Leviticus 12:1 – 13:59
Sin is a Divine Gift
Our weekly Torah reading begins laying out spiritual practices connected to human birth: “Ishah ki tazria… – When a woman conceives…” [Lev. 12:2] In his commentary on these three words, Rashi (11th Century, France,) quotes a peculiar midrash by Rabbi Simlai: “Just as the formation of mankind took place after that of the cattle, beast and fowl, when the world was created; so the law regarding mankind is set forth after the law concerning cattle, beast and fowl.” [Lev. Rabbah 14:1] What is Rashi trying to tell us here? By bringing up this midrash he explains why the laws concerning animals’ sanctity — which occupy the previous Torah portion — come before this week’s reading which explores the laws concerning human sanctity.
Rabbis like Rashi are preoccupied with this order in the six-day Creation myth. On the one hand, some argue, mankind was created last because people were to be the apex of Creation. On the other hand, many counter, in order to avoid misplaced pride, mankind was created last to be reminded that even the gnats took precedence in Creation. What concerns the rabbis most is their realization that, contrary to humans, animals are incapable of sin and may, therefore, appear to be superior to mankind; at least in God’s eyes.
We humans are capable of sin. We make mistakes, collapse into the illusion of the self and forget our Divine nature. Perhaps, because of this inherent flaw, we had to come after the gnats in the order of Creation. But our sages take a radically different perspective on the matter. Yes, sin — missing the mark, acting in a way that denies the Divine manifestation that we and the world are — is part of the human make-up, part of our social process of individuation, of self-creation. But it is not a flaw, however, rather a Divine gift. Why? Because, our sages insist, together with our propensity to sin, we are also capable of Teshuvah, of returning. Our return is to the center of our Being, remembering the Truth of who we are waiting to be uncovered beneath the veils of our habituated conditioned self.

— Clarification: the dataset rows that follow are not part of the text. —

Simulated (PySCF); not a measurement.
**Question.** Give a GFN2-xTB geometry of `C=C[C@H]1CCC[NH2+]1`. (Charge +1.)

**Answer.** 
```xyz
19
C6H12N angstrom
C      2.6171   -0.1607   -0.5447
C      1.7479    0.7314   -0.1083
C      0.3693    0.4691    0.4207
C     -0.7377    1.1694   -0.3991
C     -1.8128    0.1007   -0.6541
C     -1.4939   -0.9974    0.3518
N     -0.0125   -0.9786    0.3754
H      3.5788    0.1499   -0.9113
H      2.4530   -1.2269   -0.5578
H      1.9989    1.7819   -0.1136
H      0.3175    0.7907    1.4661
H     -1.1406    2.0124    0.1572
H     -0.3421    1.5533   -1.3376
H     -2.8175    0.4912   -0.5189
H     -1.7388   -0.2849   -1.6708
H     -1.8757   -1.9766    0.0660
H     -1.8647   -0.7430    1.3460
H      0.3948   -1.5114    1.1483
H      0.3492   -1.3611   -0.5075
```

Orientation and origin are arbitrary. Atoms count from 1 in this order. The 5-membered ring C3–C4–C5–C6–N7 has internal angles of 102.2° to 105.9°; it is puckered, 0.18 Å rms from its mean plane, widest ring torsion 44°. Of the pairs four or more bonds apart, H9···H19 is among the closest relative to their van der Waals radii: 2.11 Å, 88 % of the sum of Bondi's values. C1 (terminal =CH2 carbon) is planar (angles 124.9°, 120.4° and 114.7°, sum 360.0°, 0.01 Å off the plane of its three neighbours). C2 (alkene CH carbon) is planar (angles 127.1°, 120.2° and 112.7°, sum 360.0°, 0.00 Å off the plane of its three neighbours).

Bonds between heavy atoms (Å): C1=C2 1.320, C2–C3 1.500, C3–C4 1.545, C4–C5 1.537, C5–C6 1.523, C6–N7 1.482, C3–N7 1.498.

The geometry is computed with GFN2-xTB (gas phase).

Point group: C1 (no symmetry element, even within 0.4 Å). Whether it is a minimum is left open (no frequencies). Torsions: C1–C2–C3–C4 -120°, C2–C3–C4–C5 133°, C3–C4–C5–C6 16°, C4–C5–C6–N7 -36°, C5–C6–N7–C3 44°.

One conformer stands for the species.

Though animals are sinless, they are innately so. There is no work required on their part to maintain their sinless status. We, humans, on the other hand, have to work hard at remembering. We are to diligently and consistently engage in spiritual practices that help us disentangle from our identification with ego, create rituals and holiday celebrations that repeatedly serve to remind us that there is more to us than our self-obsession, carve out Shabbat spaces to break free from the busy-ness of ego-driven societies and retreat within ourselves. It is no mistake that this week’s Torah portion dealing with spiritual practices begins with “Isha ki tazria… –When a woman conceives;” for it is precisely through great effort and arduous labor pains that we birth the True Self that we are. Thanks to the gift of sin, we humans have the capacity to transcend our self completely and awaken to the One we are. A gnat simply can’t.
Rabbi Menachem M. Schneerson writes in his commentary: “This view, which is Rav Simlai’s, sees the two faces of man (‘Adam’ in Hebrew). On the one hand he is formed from the dust of the earth (‘Adamah’); on the other, he is capable of becoming Divine (‘Adameh la-Elyon’ — I will resemble the One’).” [Torah Studies, p.182] The Rebbe recognizes the dual character of human birth. Our animal nature puts us on par with the rest of earth’s animal kingdom. But our potential to transcend and awaken sets the unique gift of our birth apart.